Shrimp and Snow Fungus Soup

Shrimp and Snow Fungus Soup

 From June 22, 2008:  I love going to the Asian market.  Everytime I go I pick up one or two items that I have never had before.  Then I go through my cookbooks and look online for ways to use the ingredients.  This week I got dried snow fungus and Oriental water spinach (mung toi).  Both of these ingredients  have various names.  For instance the snow fungus is called white fungus, silver fungus, silver ear, white ear, and peony fungus.  I didn’t have much luck finding recipes using these ingredients that appealed to me, so I created this soup.  It’s delicate.  I actually added some julienned Oriental water spinach to my soup, but I wouldn’t do it again because it’s flavor kinda took over the soup (it wasn’t horrible).  I really liked the snow fungus.  It was slightly crunchy with a delicate flavor.  It’s definitely an ingredient I will incorporate into other recipes.
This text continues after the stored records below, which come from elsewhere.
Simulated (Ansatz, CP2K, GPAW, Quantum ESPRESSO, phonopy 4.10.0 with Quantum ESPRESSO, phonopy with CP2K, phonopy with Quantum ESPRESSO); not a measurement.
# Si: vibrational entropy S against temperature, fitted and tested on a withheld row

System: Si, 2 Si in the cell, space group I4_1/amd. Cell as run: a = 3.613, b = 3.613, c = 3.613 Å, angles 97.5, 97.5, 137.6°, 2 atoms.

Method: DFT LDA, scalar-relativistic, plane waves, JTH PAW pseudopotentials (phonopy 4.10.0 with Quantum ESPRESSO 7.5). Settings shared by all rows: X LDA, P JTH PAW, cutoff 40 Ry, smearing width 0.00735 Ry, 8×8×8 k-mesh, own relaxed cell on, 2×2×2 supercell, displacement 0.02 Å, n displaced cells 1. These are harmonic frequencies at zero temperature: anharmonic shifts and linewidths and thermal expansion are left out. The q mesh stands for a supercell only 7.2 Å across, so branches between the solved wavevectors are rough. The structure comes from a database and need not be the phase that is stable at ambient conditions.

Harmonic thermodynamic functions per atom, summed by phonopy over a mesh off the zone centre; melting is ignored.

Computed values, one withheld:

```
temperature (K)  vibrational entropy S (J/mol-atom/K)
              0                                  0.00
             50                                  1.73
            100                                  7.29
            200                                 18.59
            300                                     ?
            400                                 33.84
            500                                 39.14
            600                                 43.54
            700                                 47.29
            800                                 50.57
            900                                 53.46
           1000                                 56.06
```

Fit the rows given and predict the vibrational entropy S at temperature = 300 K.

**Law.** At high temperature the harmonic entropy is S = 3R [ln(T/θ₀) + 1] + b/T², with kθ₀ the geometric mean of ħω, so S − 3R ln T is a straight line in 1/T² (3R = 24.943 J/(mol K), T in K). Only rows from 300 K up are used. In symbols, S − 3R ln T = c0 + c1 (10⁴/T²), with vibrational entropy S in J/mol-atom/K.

Shrimp and Snow Fungus Soup

½ ounce dried snow fungus (about ¼ cup), reconstituted in hot water for about 10 minutes (until soft and expanded), then chopped coarsely after cutting away its hard knobs. 
1 teaspoon vegetable oil
1 large shallot, finely chopped
¼ lb. medium shrimp, peeled and deveined
5 cups chicken or vegetable stock
1 egg, lightly whisked
fish sauce, to taste
black pepper, to taste
fresh cilantro, finely chopped
Chili-garlic sauce

Heat the oil in a large saucepan over medium high heat, then sauté the shallot for about a minute. Stir in the shrimp and cook another minute.  Add the stock, then stir in the fungus. Bring to a simmer.  When ready to serve, pour in the egg in a slow, steady stream, stirring slowly to form ribbons. Remove from heat, season with fish sauce and black pepper, and ladle into bowls. At the last minute, sprinkle with the finely minced cilantro. Pass the chili-garlic sauce separately.

The snow fungus is pretty.  This is a picture before it is rehydrated.  It really does look like a peony.